[Stoves] Desktop research topic for someone....Re: Accidental TLUD technique discovery

Crispin Pemberton-Pigott crispinpigott at outlook.com
Wed Nov 16 19:59:00 CST 2016


Dear Neil and All

It sounds to me as if the large logs burning slowly towards the and would constitute a migrating pyrolysis front progressing at an angle along the length of the log, all of them at once. 

Thus a gasifier would have to include two conditions, an MPF plus a limited air supply that allowed the gases to be burned at will, at some distance from the gasifying zone.

I suppose all wood burns with an MPF, but that doesn't make every 'fire' a pyrolysing stove. All fires are gas fires (save a few chemical reactions involving metals). That doesn't make them gasifiers. 

I take up the question of the word 'riddling'. In the days of yore when everyone burned coal if the kitchen stove, the grate was not a 'wood grate' as we now prefer to make them, they consisted of individual grate bars that had a square end accessible by opening a door on the front. 

When I was young we heated the house with three coal shoes and the one in the kitchen had this type of bar-grate. When the ash build up was reasonable, a loose handle was slipped over the square end of the bar and they were rotated a little back and forth (not round and round). Each bar was thus 'riddled'. The grate was not shaken as there was no single grate to shake. 

I understood the word 'riddle' to mean the action of shaking the bars individually to bring down the ash. If stones built up they could of course be rotated to drop them. 

Shaking the grate is a different concept from what we consider a wood stove grate being bodily shaken to drop the ash. Such a grate cannot be 'riddled'. 

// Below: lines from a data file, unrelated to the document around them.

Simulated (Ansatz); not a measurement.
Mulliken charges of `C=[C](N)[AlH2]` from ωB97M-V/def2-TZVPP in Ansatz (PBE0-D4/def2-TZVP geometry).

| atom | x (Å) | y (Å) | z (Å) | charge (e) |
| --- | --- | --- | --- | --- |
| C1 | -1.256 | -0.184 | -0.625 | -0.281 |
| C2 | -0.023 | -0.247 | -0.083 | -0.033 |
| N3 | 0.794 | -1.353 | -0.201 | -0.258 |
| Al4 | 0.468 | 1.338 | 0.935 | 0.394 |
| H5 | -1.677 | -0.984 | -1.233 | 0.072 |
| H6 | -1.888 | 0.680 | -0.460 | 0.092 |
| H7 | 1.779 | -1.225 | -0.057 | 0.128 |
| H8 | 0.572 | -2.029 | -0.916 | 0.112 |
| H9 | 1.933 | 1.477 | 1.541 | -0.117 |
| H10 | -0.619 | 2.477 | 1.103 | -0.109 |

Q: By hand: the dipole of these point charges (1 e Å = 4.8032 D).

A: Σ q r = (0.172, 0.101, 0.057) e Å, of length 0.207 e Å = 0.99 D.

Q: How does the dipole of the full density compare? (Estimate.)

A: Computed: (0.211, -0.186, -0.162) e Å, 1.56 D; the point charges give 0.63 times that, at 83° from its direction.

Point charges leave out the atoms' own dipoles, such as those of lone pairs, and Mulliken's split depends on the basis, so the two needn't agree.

Is that true? It is very possible the colloquial meaning now extends to shaking the ‎grate. Riddle me this. 

Regards 
Crispin

On 16 Nov 2016 at 16:10, Paul Anderson wrote:

> Anyone,
> 
> Please do some searching about what Crispin describes below. And 
> please share with the Stoves Listserv.
> 
> Paul

Well, I bought an ebook copy of Baden Powell's original 1908 'Scouting 
for Boys', it only took me all evening to then find out how to read the 
**** thing - sorry, mustn't forget:

'A scout smiles and whistles under all difficulties' - an anatomical 
impossibility of course, but I digress:

BP did not know the 'upside down fire', so Crispin's scout leaders didn't 
get it from him!

He describes how to light a pyramid fire, and how to tend a 'star fire' 
which is a 3 stone fire without mention of any stones:

"The »star fire« consists of logs placed like the spokes of a wheel."

and he provides a little drawing

"A great thing for a cooking fire is to get a good pile of red-hot wood 
embers, and if you use three large logs, they should be placed on the 
ground, star-shaped, like the spokes of a wheel, with their ends centred 
in the fire. A fire made in this way need never go out, for as the logs 
burn away you keep pushing them towards the centre of the fire, always 
making fresh red-hot embers there. This makes a fire which gives very 
little flame or smoke."

Interestingly the following link is to a modern 'Scout Manual' which has 
a cover picture of a pyramid fire, but all ablaze so hard to tell how it 
was lit:

http://www.traditionalscouting.co.uk/documents/scout_handbook/The%20Scout%
20Handbook.pdf

In a mini biography of BP it describes how at school......

"....he explored his interest of wood-craft and learned lots of his 
scouting skills. Although officially off limits, he would sneak out into 
the wood surrounding his school where he learned to move silently to 
avoid detection. He also caught and cooked rabbits and other animals, 
being careful not to give his position away with smoke." 

He talks in SFB about using a minimum of wood, and he was aware of how 
American Indians and Zulus amongst other indigenous peoples used fire, 
but his skills don't seem to have extended to the top lit fire.

"The Guide Handbook", late sixties, early 70s has no mention either, just 
the pyramid.

The mystery deepens!

Goodnight, Neil Taylor

P.S. Got the breakfast stove burn right this morning using a half fill of 
damp wood. This really tames and controls the stove nicely, and allows 
for ignoring the stove while eating breakfast, and returning to a nearly 
boiled kettle with good quantity of glowing char for quickly reviving, 
and char to save afterwards. So the damp wood is doing me a favour, not 
merely demonstrating making the best of bad fuel. At the end of the 
batch pyrolysis, and the cooking, I had the stove full of char and 
torrified wood from keeping it generously refuelled. It took quite a 
handful of fresh dry wood without smoking, basically until it was full, 
and brought the kettle almost to the boil by the time I returned to it. 
The stove never choked with ash, keeping a good primary air flow and I 
didn't need to riddle (shake) it.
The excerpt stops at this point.